Mortgage lenders that exclusively use online applications approve loans quicker, experience fewer defaults, encourage refinancing and respond to demand shifts better than brick-and-mortar rivals, according to a New York Federal Reserve report released Thursday.
The Federal Reserve’s New York branch studied how mortgages from financial technology companies (fintechs) compared to those extended from banks in key categories. The study is part of the Fed’s broader efforts to understand how fintechs will reshape the financial world.
Fintech lenders seek to connect customers with outside sources of capital or holdings from investors and promise a quicker, easier process than going through a bank. The providers offer services through software, internet applications and even smartphone applications.
Fintech advocates have long insisted that the new lenders would fill gaps left by banks and widen the scope of who can apply and secure a mortgage.
While the New York Fed found that mortgages from fintechs were quicker and sturdier than those offered by banks, it didn’t find evidence of fintechs reaching previously unserved clients.

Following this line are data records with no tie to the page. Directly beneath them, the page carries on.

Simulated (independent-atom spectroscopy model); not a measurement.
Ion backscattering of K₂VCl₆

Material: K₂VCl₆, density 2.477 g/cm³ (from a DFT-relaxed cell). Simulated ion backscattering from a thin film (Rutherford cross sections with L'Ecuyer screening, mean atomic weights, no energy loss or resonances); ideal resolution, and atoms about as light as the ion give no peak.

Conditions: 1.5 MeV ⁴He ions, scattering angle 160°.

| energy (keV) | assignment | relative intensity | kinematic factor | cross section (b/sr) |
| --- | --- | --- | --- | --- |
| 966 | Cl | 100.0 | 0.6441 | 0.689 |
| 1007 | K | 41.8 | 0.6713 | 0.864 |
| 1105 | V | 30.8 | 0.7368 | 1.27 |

“FinTech lenders process mortgages quickly without increasing loan risk, respond elastically to demand shocks, and increase the propensity to refinance, especially among borrowers that are likely to benefit from it,” the report reads. “We find, however, little evidence that FinTech lending is effective at allocating credit to otherwise constrained borrowers.”
The New York Fed reviewed data on mortgages issued between 2010 and 2016. Fintech lending has grown annually by 30 percent from $34 billion to $161 billion, 8 percent of the market, in that time, it reported. Much of that growth is in refinances and loans for low-income Americans insured by the Federal Housing Administration (FHA).
“The emergence of several stand-alone FinTech firms as major lenders over the last few years is a strong indicator that fundamental change is underway,” the report reads. “These firms are at the technological frontier and focus exclusively on the new business model.”
Fintech lenders processed mortgage applications faster, but did not issue riskier loans because of it, the New York Fed found. Online platforms approved purchase mortgages 9.2 days quicker and refinancing applications 14.6 days quicker than the traditional process.
The New York Fed studied FHA-insured mortgages, the riskiest slice of the market, to gauge how fintechs and banks compare in default rates. It found that fintech mortgages defaulted at a 25 percent lower rate than those from traditional lenders, adjusted for unique aspects about the loans.
“The difference in default rates varies across specifications but is statistically significant in almost all of them and the magnitude is economically large,” the report reads.